Blog / 22 September 2014

Mark Rutte in Manhattan

Mark Rutte in Manhattan

However, a great number of powerful forces, like large oil companies, are still at bay denying the problems at hand. Barely four months ago, we witnessed how the Telders Foundation, the scientific institute affiliated to the Dutch political party VVD, issued the climate skeptic report ‘Zeker van Energie’. Political heavyweight Ed Nijpels of the VVD hastily distanced himself from the report, and VVD-minister Kamp refused to accept the recommendations, thereby continuing his support of wind energy.


Even Mark Rutte has made a strong case for ‘green-right’ in the past. Together with 150 other heads of government, he has been invited by UN boss Ban Ki-moon to attend the UN Climate Summit in New York. Rutte has ignored the publicised opinion of his party’s scientific institute, and will be present in Manhattan this Tuesday. Ban Ki-moon has requested the heads of government whom he has invited to the Summit to ‘stress the urgency of climate change’, while also calling for ‘climate action and ambition’. Or, in layman’s terms: a request to governments to pull out their wallets. This will however prove to be a tricky task, as we are currently dealing with a long list of other global crises which also demand large monetary contributions.


So what does prime-minister Rutte have in store for Manhattan? Up until now, most countries have been rather careful regarding their position and possible contribution. The only exception however is Angela Merkel. Germany’s Chancellor has come forward with €750 million; this amount is intended for the so-called ‘Green Climate Fund’, a UN fund in the making which will support developing countries and their measures against climate change. From this fund, up to $100 billion a year will eventually have to be invested in climate until 2020. Our opinion is that prime-minister Rutte, once he sets foot in Manhattan, should follow Merkel’s example and pledge a substantial financial contribution. By doing so, he can set a precedent and kickstart the climate negotiations of later this year, during which the usage of the fund will be discussed.


Manhattan will be teeming with government officials, VIPS and other important people. Rutte will have the opportunity to meet many of them. Yet, are they really the main characters of this drama? Actually we would much rather see Rutte in contact with those people who have already been affected by the consequences of climate change. After all, it is their seldom told stories which should be heard at such events. This time, however, they will be present in the program ‘Voices from the Climate Front Lines’. Rutte will also be able to listen to inspiring initiatives set up by local groups fighting against their changing environment. Like people such as Ursula Rakova in Papua New Guinea, who – together with her entire village - has been trying to move to the mainland as their island has been affected by salinisation and is on the verge of being flooded. Or take Ken Kinney, who is dedicated to sharing his knowledge amongst farmers in Ghana, so that food production remains stable despite the absence of rain.

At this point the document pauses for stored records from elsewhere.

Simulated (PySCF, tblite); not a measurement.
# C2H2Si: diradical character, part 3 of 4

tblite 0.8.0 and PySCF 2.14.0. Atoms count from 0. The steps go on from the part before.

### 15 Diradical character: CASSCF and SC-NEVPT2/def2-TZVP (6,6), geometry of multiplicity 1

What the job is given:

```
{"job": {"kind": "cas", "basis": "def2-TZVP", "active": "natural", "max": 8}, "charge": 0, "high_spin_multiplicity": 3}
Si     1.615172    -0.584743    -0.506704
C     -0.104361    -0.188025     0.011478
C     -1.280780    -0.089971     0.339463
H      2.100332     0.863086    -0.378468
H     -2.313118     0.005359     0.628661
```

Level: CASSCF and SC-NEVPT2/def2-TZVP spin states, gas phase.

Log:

Last year it was decided that the funding for climate, to be announced in Manhattan, will be taken from the Dutch development aid budget. This is, however, a peculiar logic. Why should there be less money for developing countries to solve a problem which not they, but the Western world and the Chinese have caused? Moreover, the Dutch House of Representatives has decided that Dutch money for climate should come from not only the government, but also from companies. Our opinion is that tax money (because that is what it eventually is about) should not be used to coax companies to join in. This would leave too little for the important work of Ursula and Ken. After all, investments from companies often have negative outcomes for people like them. Therefore, it should be Rutte’s task to listen to Ursula and Ken and conclude that the Netherlands should spend a significant proportion of public money on large climate change issues.


The Dutch taxpayer prefers transparency when it comes to knowing where his money goes. In 2010, the Netherlands was the first to set up an accessible online overview of climate funding expenditure during 2010-2012. Upon his return from Manhattan, Rutte should seek to revive this initiative. At the moment, it seems as though millions of euros paid by Dutch citizens have disappeared in an obscure forest of funds. This obviously does not contribute to raising support for the cause. And, what also isn’t helping is that we are spending much on tackling climate change on the one hand, while at the same time are supporting a bank such as the World Bank, which continues to invest in coal-fired power plants and other hazardous techniques. All in all, the fight against climate change demands a consistent policy in all areas. It is prime-minister Rutte’s task at the Summit to convey this message. Because – eventually - all other current global crises are peanuts in comparison to the climate crisis.